Addressing public finance management and development challenges in Benin
By Daniel Ndoye
Benin’s economic landscape is characterized by the Government’s intention to implement structural investment programmes in several economic sectors (transportation, energy, health, tourism, agriculture, etc.). Of a total amount of 6,529 billion CFA francs, or USD 13.8 billion, covering the 2014-2018 period, this development strategy seeks to raise the investment rate to about 27% of GDP in 2018, compared to 19% in 2013. It received the international financial community’s backing during the Paris roundtable held in June 2014. The economic environment is also marked by the sharp drop in oil prices and by the entry into force of the Economic Community of West African States (ECOWAS) Common External Tariff (CET) on January 1, 2015, whose impact on public finance merits an in-depth analysis. Thus Benin’s economic scenario will entail new revenue mobilization and public expenditure management challenges. I addressed this topic in a recent African development Bank study.

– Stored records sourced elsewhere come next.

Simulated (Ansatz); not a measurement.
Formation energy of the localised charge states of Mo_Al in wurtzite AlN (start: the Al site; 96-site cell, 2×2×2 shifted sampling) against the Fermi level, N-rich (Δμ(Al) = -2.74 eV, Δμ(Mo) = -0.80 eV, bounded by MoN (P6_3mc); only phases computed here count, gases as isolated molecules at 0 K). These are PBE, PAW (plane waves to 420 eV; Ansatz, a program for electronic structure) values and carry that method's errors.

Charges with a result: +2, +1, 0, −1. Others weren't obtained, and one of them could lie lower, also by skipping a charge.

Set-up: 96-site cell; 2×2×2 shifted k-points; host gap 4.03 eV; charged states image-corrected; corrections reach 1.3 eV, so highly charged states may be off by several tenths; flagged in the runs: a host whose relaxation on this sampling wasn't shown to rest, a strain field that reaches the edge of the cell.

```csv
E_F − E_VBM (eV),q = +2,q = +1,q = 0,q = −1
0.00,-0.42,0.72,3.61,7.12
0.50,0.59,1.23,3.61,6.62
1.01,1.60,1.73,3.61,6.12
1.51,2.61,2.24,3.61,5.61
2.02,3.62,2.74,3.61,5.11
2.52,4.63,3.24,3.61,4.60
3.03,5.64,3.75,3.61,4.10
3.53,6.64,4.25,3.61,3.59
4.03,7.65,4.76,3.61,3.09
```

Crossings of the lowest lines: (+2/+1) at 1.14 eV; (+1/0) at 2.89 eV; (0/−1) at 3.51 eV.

Despite progress made by Benin in public finance management over the last decade, analysis of the public finance structure reveals points of vulnerability, namely: (i) heavy dependence of public revenue on re-export trade with Nigeria; (ii) a narrow tax base with the predominance of the informal sector, particularly in the hydrocarbon sector; (iii) public expenditure focused on recurrent expenditure, particularly salaries; (iv) low contribution of domestic resources to capital expenditure and project implementation delays.
In order to overcome these weak points, enable the implementation of the Structural Investment Programme and face the entry into force of the ECOWAS Common External Tariff (CET), particular attention should be paid to the following actions as indicated in the AfDB study:
- Broadening the tax base would enable the country to increase its resources and reduce the vulnerability of these resources to re-export trade – vulnerability that could be compounded by the entry into force of the CET. Increased internal revenue is more important than ever given the need to identify additional tax funds to support investment programmes and to catalyze the mobilization of external resources. Despite this determination to raise the level of investment, the contribution of domestic resources to investment is expected to remain unchanged at 3.5% of GDP between 2015 and 2017, still below the West African Economic and Monetary Union (WAEMU) average. The State must, therefore, continue to implement financial services strategic modernization programmes, namely: extension of the Individual Taxpayer Identification Number (ITIN) and the fight against tax fraud and evasion; and the modernization of financial services.
- The fight against the illegal sale of smuggled gas, or “kpayo”, would likely contribute to increased tax revenue. As illustrated in a recent blog post, the reduction of petrol prices and changes in the structure of subsidies in Nigeria open a window of opportunity for the development of new solutions that could extend beyond the simple fight against an illegal market. These solutions could ensure the development of a scheduled comprehensive programme including a revision of taxes on petrol-derived products, incentives to build gas stations, and the reintegration of “kpayo” (meaning “not original” in the local Goun language) sellers into the formal economy. Such a program would lead to a beneficial situation for all stakeholders. Less resistance could be expected from the population compared with previous attempts to fight against smuggled gas, since the action would be part of a structured programme: the ex-ante negative impact of a decline in the illegal trade in gasoline on transport fares and inflation would be offset by a drop in pump prices at filling stations.
- Streamlining recurrent expenditure – especially salaries – and eliminating bottlenecks in the public expenditure chain. Beyond the implementing of the new budgetary approach, based on programme budgeting, which was launched by the Government in 2015, the improvement of the expenditure chain requires a more efficient public procurement system. Specifically, it is crucial that the existing mechanisms in the new Public Procurement Code; that is, the decrees setting timeframes for public procurement bodies and public service delegations and the ones relating to the partial delegation of public contract approval powers to ministers, be strictly applied. It is also crucial to modernize the public procurement system and build the capacity of contracting authorities. The operationalization of the overall public service reform strategy is another priority for controlling payroll size.